The value of these super-abundant follies will trend rapidly to zero once margin calls and other bits of reality drastically reduce demand.
Inflation, deflation, stagflation–they’ve all got proponents. But who’s going to be right? The difficulty here is that supply and demand are dynamic and so there are always things going up in price that haven’t changed materially (and are therefore not worth the higher cost) and other things dropping in price even though they haven’t changed materially.
So proponents of inflation and deflation can always offer examples supporting their case. The stagflationist camp is delighted to offer a compromise case: yes, there are both deflationary and inflationary dynamics, and what we have is the worst of both worlds: stagnant growth and declining purchasing power.
What’s missing in most of these debates is a comparison of scale: deflationists point to things like big-screen TV prices dropping. OK, fine: we save $300 on a TV that we might buy once every two or three years. So we save $100 a year thanks to this deflation.
Meanwhile, on the inflationary side, healthcare insurance went up $3,000 a year, childcare went up $3,000 a year, rent (or property taxes) went up $3,000 a year and care for an elderly parent went up $3,000 a year: that’s $12,000. Now how many big-screen TVs, shoddy jeans, etc. that dropped a bit in price will we have to buy to offset $12,000 in higher costs?

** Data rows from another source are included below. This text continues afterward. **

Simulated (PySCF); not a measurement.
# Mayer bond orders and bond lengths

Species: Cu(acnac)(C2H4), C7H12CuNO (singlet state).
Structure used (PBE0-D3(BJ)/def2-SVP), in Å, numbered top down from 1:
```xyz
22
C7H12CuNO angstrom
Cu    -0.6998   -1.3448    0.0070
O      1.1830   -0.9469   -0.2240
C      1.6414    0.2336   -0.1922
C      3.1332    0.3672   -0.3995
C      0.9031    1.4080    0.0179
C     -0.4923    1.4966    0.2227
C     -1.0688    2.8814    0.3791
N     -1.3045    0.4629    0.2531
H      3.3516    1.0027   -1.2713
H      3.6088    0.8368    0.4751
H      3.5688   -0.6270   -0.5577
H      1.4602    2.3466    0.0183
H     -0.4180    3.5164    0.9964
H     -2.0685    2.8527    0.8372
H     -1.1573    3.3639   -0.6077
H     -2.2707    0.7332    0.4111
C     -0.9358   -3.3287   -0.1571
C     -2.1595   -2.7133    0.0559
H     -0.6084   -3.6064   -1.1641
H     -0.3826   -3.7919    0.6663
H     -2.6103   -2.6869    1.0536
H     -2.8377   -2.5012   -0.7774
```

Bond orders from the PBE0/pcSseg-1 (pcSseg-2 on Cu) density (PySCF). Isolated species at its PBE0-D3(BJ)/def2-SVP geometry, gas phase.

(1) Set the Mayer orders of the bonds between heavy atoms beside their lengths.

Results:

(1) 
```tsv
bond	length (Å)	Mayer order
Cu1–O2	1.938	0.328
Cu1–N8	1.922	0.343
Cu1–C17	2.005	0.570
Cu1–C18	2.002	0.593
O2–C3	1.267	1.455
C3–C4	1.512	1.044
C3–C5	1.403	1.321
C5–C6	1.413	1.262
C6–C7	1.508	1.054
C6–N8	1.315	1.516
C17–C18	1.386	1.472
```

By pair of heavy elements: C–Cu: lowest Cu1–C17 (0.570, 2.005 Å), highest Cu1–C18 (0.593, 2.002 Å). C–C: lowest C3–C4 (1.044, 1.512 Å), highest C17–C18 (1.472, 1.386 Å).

This is the problem with abstractions like statistics: TVs dropped 20% in cost, while healthcare, childcare, assisted living and rent all went up 20%–so these all balance out, right?
There are two glaring omissions in all the back-and-forth on inflation and deflation:
1. Price is set on the margins.
2. Enterprises cannot lose money for very long and so they close down.
Let’s start with an observation about the dynamics of price/cost: supply and demand. As a general rule, things that are scarce and in high demand will go up in price, and things that are abundant and in low demand will drop in price.
Whatever is chronically scarce and necessary for life will have a ceaseless pressure to cost more, whatever is abundant and no longer desirable will have a ceaseless pressure to cost less.
Now we come to the overlooked mechanism #1: Price is set on the margins. Housing offers an example: take a neighborhood of 100 homes. The five sales last year were all around $600,000, and so appraisers set the value of the other 95 homes at $600,000.
Things change and the next sale is at $450,000. This is dismissed as an outlier, but then the next two sales are also well below $500,000. By the fifth sale at $450,000, the value of each of the 95 homes that did not change hands has been reset to $450,000. The five houses that traded hands set the price of the 95 houses that didn’t change hands. Price is set on the margins.
The biggest expense in many enterprises and agencies is labor. Those who own enterprises know that it’s not just the wage being paid that matters, it’s the labor overhead: the benefits, insurance and taxes paid on every employee. These are often 50% or more of the wages being paid. These labor overhead expenses have skyrocketed for many enterprises and agencies, increasing their labor costs in ways that are hidden from the employees and public.
It’s important to recall that roughly 3/4 of all local government expenses are for labor and labor overhead–healthcare, pensions, etc. Where do you think local taxes are heading as labor and labor-overhead costs rise? What happens to pension funds when all the speculative bubbles all pop?
The cost of labor is also set on the margins. The wage of the 100-person workforce is set by the five most recent hires, and if wages went up 20% to secure those employees, the cost of the labor of the other 95 workers also went up 20%. (Employers can hide a mismatch but not for long, and such deception will alienate the 95% who are getting paid less for doing the same work.)